2008–2012 Icelandic Financial Crisis

2008–2012 Icelandic Financial Crisis

The 2008–2011 Icelandic financial crisis was a major economic and political crisis in Iceland that involved the collapse of all three of the country's major privately owned commercial banks, following their difficulties in refinancing their short-term debt and a run on deposits in the Netherlands and the United Kingdom. Relative to the size of its economy, Iceland’s systemic banking collapse is the largest suffered by any country in economic history.

In late September 2008, it was announced that the Glitnir bank would be nationalised. The following week on 7 October 2008, control of Landsbanki and Glitnir was handed over to receivers appointed by the Financial Supervisory Authority (FME). Two days later, the same organization placed Iceland's largest bank, Kaupthing, into receivership as well. Commenting on the need for emergency measures, Prime Minister Geir Haarde said on 6 October, "There a very real danger... that the Icelandic economy, in the worst case, could be sucked with the banks into the whirlpool and the result could have been national bankruptcy." He also stated that the actions taken by the government had ensured that the Icelandic state would not actually go bankrupt. At the end of the second quarter 2008, Iceland's external debt was 9.553 trillion Icelandic krónur (€50 billion), more than 80% of which was held by the banking sector. This value compares with Iceland's 2007 gross domestic product of 1.293 trillion krónur (€8.5 billion). The assets of the three banks taken under the control of the FME totaled 14.437 trillion krónur at the end of the second quarter 2008, equal to more than 11 times of the Icelandic GDP, and hence there was no possibility for the Icelandic Central Bank to step in as a last lender of resort when they were hit by financial troubles and started to account asset losses. As part of the urgently passed emergency law on 6 October, the path forward for the receivership held banks was dictated to be a secretion of all domestic assets into new surviving public owned domestic versions of the banks, while leaving the foreign remainings of the banks into receivership and liquidation. This move worked as a protecting hand for the Icelandic economy, as it meant that the domestic residents would not suffer any losses from the systemic bank failure.

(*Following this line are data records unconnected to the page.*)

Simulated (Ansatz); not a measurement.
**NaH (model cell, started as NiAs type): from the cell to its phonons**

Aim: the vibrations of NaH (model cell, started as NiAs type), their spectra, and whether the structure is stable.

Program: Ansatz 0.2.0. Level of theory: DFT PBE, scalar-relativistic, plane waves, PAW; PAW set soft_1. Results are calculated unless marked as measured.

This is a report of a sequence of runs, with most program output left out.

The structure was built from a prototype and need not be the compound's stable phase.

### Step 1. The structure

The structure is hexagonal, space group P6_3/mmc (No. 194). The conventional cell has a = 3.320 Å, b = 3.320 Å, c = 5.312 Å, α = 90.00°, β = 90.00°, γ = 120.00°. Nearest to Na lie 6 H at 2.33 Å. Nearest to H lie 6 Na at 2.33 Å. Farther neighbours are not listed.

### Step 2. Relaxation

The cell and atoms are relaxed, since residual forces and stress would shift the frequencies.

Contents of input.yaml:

However, the financial crisis still had a serious negative impact on the Icelandic economy. The national currency fell sharply in value, foreign currency transactions were virtually suspended for weeks, and the market capitalisation of the Icelandic stock exchange fell by more than 90%. As a result of the crisis, Iceland underwent a severe economic recession; the nation's gross domestic product (GDP) dropped by 5.5% in real terms in the first six months of 2010. Outside Iceland, more than half a million depositors (far more than the entire population of Iceland) found their bank accounts frozen, as a result of the foreign branches of the three Icelandic banks were thrown into receivership; and a subsequent diplomatic dispute (known as the Icesave dispute) also evolved over repayment of deposit insurance between Iceland at one side versus United Kingdom and the Netherlands.

The main countermeasures to combat the crisis were:

  • Enforcement of strict capital controls (incl. a temporary suspension of all official currency exchange) on 6 October 2008 - to help protect the ISK currency.
  • Activation on 17 November 2008 of a $5.1bn big sovereign bailout package (of which $2.1bn came from IMF and the remaining $3.0bn from a group of Nordic countries) - to help finance budget deficits and the creation of domestic banks.
  • Implementation of austerity measures as part of the needed fiscal consolidation.
  • Activation of "Minimum deposit guarantee repayment loans" (€1.2bn from Germany; while the €4.0bn of offered Icesave loans from UK and Netherlands never was accepted) - to help finance the minimum deposit repayment to foreign account holders having lost their savings due to the bankruptcy of the Icelandic banks.

The window with bailout support for the Icelandic state officially ended on 31 August 2011, without being extended with new extra loans or Precautionary Conditioned Credit Lines. As originally planned by IMF, Iceland instead managed indeed to regain complete access to financial markets to cover its future funding needs, and in first half of 2012 started to repay some of the established bailout debt. As of January 2013, the enforced capital controls is however still needed to protect the currency, and although it is being recommended by IMF to be lifted (in order to pave the way for foreign investments entering into the Icelandic territory), they also preach it should not happen before the Balance of Payments is entirely stable and the central bank has succeeded to build up a substantial foreign capital reserve (or sterilized some excessive amounts of ISK in circulation). In regards of repayment of minimum deposit guarantees, all these amounts have now also been repaid through the liquidation of assets by the receiverships for all three bankrupt banks; which was possible because the Icelandic law grant an exclusive first priority for repayment of these guarantees before the remaining priority claims and general claims from creditors are dealt with. A new era with positive GDP growth started in 2011, and has helped foster a gradually declining trend for the unemployment rate. The government budget deficit after being up at 10% of GDP in 2009 and 2010, has now also been brought back to a more acceptable level at 3.4% of GDP in 2012; which along the way created the basis for the debt-to-GDP ratio to decline from its maximum at 101% in 2011 to 97% in 2012. The remaining challenges for the economy as of January 2013, is to lower its relatively high level of HICP inflation rate (which increased to 6.0% in 2012), and to lower the depreciation pressures against its national currency.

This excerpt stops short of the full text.